When Christoffer Boe made Allegro, he was faced with the almost impossible task to follow up Reconstruction with a film that would meet, preferably even exceed people's expectations. Allegro doesn't quite cut it, but man does it come close. It's a different film altogether and it's difficult to compare it directly to Reconstruction, but Boe's signature is clearly present, making it into another cinematic spectacle.
For whatever reason, Allegro (much like the rest of Boe's oeuvre) never made the same splash as Reconstruction did. By now you have to look far and hard to even catch a glimpse of a possible English-friendly DVD release, which is a real shame because Boe is one of Europe's biggest talents. That said, Allegro is quite hard on its audience, all too ready to alienate them from what is a beautiful and emotional film.
Allegro is a very harsh mix of traditional arthouse cinema injected with an overdose of modern film making. The setting is as classic as they come though. The main protagonist is Zetterstrøm, a talented piano player, moving around inside a realm of very decent and high-class people. But that's just how it all starts off. After a disastrous romance Zetterstrøm literally locks up his memories and emotions in a box. The box explodes, blows up into its own micro universe and takes over a part of Kopenhagen.

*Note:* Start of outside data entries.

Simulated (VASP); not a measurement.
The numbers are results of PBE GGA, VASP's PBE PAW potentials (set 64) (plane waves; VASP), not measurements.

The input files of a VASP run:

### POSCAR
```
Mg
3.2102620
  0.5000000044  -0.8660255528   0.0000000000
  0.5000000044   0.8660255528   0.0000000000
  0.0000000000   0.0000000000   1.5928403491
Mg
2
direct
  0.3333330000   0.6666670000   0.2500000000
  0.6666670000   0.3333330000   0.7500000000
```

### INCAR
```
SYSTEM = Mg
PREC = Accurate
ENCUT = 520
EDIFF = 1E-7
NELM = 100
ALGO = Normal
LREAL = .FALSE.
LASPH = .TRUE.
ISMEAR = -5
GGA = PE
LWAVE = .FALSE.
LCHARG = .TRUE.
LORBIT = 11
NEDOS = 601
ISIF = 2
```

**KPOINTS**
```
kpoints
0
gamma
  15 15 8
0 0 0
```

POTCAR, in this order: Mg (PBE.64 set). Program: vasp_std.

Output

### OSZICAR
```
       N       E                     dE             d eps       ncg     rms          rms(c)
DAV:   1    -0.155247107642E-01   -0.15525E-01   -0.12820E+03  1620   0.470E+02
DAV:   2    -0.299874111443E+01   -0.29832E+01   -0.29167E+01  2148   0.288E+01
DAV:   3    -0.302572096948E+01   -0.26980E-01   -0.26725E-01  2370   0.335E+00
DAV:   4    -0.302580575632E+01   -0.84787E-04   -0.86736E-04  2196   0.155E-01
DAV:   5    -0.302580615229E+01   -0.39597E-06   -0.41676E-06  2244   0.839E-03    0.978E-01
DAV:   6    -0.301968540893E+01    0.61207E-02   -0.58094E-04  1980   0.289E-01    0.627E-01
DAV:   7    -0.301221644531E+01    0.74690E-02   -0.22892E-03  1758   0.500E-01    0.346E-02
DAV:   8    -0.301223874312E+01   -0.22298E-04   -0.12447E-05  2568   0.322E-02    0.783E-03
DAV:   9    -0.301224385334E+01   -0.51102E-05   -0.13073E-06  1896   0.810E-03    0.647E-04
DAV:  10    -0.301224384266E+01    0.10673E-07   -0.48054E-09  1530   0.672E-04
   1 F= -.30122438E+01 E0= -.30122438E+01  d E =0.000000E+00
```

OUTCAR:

Scientists are at odds with the phenomenon, unable to find a proper explanation for what has happened. They label the place "The Zone" (there's your Stalker link) and leave it as is, since nothing bad seems to be happening (apart from the fact that a small part of Kopenhagen has now completely been shut off from the rest of the world). In the meantime, Zetterstrøm goes on living his life, continuously improving himself as a piano player. That is, until he gets an invitation to return to Kopenhagen and to visit The Zone. Not your typical arthouse story, now is it?
Visually Allegro is nothing less than stunning. Boe finds the perfect balance between nervous, edgy camera work and lavishly stylized visuals. Boe's zooms, pans, jerky shots and noisy image quality may sound like a recipe for ugly realism, but Allegro is filled with superb images that linger throughout the film (a style that Von Trier managed to copy really well in Antichrist). As for the CG, it is surprisingly effective. There isn't all that much, but it's more than just some functional bit processing, even adding to the overall stylistic impression of the film.
The soundtrack is probably the most traditional part of Allegro. It is a selection of piano tunes, very much in line with the subject of course, but not very daring. That said, it's a quality selection of musical pieces and Boe dares to stray from the beaten path, at times incorporating darker, more ambient-like pieces into his film. It's not as exciting as I'd hoped it would be, but Boe clearly knows how to incorporate music into his films.
The acting is overall strong too. Ulrich Thomsen takes up the role of Zetterstrøm and does so with great conviction. He brings a lot of pain and depth to his character, without making him too sad or whiny. Christensen is solid as Zetterstrøm's romantic interest (though no contest for Reconstruction's Bonnevie), Moritzen and Nicolas Bro (a Boe regular) both have strong secondary roles.
At its core, Allegro is a deceptively simple story about loss and romance, wrapped in a strange, allegoric sci-fi/fantasy setup. The result is refreshing and works well on both accounts. The drama is strong and convincing while the fantasy aspect is novel and exciting. It's a great combination of elements, but it could deter more traditionally inclined film fans who could find it difficult to accept both worlds in one single film.
I think Reconstruction still comes out as the winner when comparing both films to each other, but the difference in quality is ever so slight and the way Boe confirms his status with Allegro is simply amazing. The result is a strong, unique and captivating film that draws a few parallels to older classics, but stands well on its own. A true delight, sadly looked over by most people. It's a shame that people lost track of Boe because the man is one of the most visionary directors of modern cinema and deserves to be recognized.